Fall 2013

Wheeled Animal Effigies in Mesoamerica


Archaeologists had long assumed that Mesoamerican civilizations did not use wheeled transportation because they were ignorant of the technology. But this view was challenged in the 1940s with the discovery, around Veracruz in Mexico, by Gordon Ekholm of small figurines of peccaries, armadillos, and horses with wheels instead of legs. Later excavations in Mexico and elsewhere found similarly wheeled cats, dogs, monkeys, crocodiles, iguanas, and jaguars, like the one depicted here.

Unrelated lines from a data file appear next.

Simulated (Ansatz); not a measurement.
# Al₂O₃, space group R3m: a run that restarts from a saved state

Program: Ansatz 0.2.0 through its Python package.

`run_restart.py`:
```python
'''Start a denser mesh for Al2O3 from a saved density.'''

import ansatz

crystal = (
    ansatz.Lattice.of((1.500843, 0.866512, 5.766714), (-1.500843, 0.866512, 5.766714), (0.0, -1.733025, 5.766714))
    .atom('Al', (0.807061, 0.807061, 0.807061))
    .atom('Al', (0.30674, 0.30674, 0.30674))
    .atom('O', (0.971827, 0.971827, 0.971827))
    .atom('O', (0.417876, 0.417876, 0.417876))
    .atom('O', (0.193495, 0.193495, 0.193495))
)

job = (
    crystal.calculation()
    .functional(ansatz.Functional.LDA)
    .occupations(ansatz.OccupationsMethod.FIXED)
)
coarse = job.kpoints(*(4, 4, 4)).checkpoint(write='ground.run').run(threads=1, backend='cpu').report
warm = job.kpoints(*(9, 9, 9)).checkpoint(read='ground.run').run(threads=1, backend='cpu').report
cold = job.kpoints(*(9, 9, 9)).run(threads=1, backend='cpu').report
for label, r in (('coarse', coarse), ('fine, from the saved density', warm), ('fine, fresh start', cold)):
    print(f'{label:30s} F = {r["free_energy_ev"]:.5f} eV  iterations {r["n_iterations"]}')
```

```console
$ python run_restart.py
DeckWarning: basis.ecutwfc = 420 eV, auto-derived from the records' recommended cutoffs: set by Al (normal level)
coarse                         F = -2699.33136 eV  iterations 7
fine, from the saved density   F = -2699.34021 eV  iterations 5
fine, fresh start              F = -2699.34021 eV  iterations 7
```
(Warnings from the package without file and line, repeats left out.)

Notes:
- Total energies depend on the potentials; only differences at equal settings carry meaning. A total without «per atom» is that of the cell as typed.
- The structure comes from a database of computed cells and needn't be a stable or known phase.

The question of whether these small sculptures were effigies or toys was the subject of debate; the figurines were no longer being made by the time of the Spanish conquest, and thus the conquistadors had no occasion to see them in use. But contemporary scholars, citing both the evident care with which they were treated and their location in dedicatory caches associated with mound construction, believe that their primary function was ritual. The discovery, of course, also raised the question of why the wheel was never scaled up to be used for transportation. Proposed answers include the lack of draft animals and the rugged landscape.

Richard A. Diehl & Margaret D. Mandeville, “Tula, and wheeled animal effigies in Mesoamerica,” Antiquity, vol. 61, no. 22, July 1987.